Recent breakthroughs in understanding of current-induced magnetization dynamics in nano-structures have led to the emergence of a new type of microwave spin-torque nano-oscillatorssources. The goal of this collaborative research program is to create experimental prototypes and develop a theory of operation of two novel microwave signal-processing devices that are based on spin-torque nano-oscillators : (i) ultra-fast broadband spectrum analyzer;(ii) on-chip microwave signal modulator. The proposed devices are based on a new oscillator geometry with two ?free? magnetic layers. In this geometry, the free layers precess in directions opposite to each other, thus doubling the frequency of the generated microwave signal. This novel geometry will pave the way towards the development of oscillator-based devices with operation frequency of up to 80 gigahertz. Another goal of this program is to research the possibilities for wireless on-chip and chip-to-chip communications between the developed nano-sized devices, that will allow them to exchange and process microwave signals without high-resistance power-inefficient wire interconnects.

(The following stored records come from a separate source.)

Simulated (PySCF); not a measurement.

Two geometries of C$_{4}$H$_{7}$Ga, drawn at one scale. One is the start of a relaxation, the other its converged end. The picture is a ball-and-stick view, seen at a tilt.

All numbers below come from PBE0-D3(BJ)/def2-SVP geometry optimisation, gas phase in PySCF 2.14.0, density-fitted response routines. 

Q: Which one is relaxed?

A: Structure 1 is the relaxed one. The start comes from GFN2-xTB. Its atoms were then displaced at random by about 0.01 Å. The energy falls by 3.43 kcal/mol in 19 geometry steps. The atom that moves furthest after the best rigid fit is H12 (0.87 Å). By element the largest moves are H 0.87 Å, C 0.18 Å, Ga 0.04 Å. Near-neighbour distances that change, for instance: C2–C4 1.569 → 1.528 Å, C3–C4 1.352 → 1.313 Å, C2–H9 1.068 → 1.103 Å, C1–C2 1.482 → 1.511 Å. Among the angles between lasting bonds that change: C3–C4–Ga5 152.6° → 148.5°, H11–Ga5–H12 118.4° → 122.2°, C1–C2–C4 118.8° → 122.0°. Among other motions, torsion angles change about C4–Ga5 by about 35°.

Intellectual merit: The proposed research program will have a transformative impact on the field of microwave nano-spintronics, and will lead to the development of a new concept of nano-sized on-chip microwave signal processing devices with wireless communication capabilities. The development of this transformative concept could change the way system engineers think about integration of individual nano-scale devices into nano-spintronic integrated circuits. The proposed research will also advance our understanding of the physics of interactions between spin-polarized currents and dynamic magnetization in magnetic nanostructures. The approach is to use the full benefit of synergistic interaction between the experimental group at the University of California, Irvine and the theoretical group at the Oakland University. This collaborative effort will be enhanced by interactions with leading US and European research groups, and with leading domestic industrial partners to achieve a breakthrough in the development of device technology for microwave nano-spintronics.
Broader impacts: The proposed research program will impact society in multiple ways. The new types of microwave on-chip nano-scale signal processing devices developed in this program will help maintain US leadership in microwave electronics. A number of undergraduate and graduate students will be exposed to the modern methods of nanoscience and nanotechnology, and will interact with the leading foreign and domestic research groups, as well as with our industrial partners. The proposed program will prepare valuable specialists for the US electronics and magnetic recording industries that are currently undergoing a rapid transition from the micro- to the nano-scale, and will enhance the US research infrastructure. A special mentoring program for post-doctoral researchers, educating them on writing research proposals and organizing collaborative research, will prepare our postdocs for the future independent scientific careers. The outreach activities (lectures and demonstrations on nanoscience and nanotechnology tailored for K-12 teachers and students) will contribute to the development of skilled workforce and scientifically informed public. The proposed program will also create a strong impact on education as a result of incorporating theoretical and experimental methods of nanotechnology into the graduate and undergraduate university curricula by the program participants.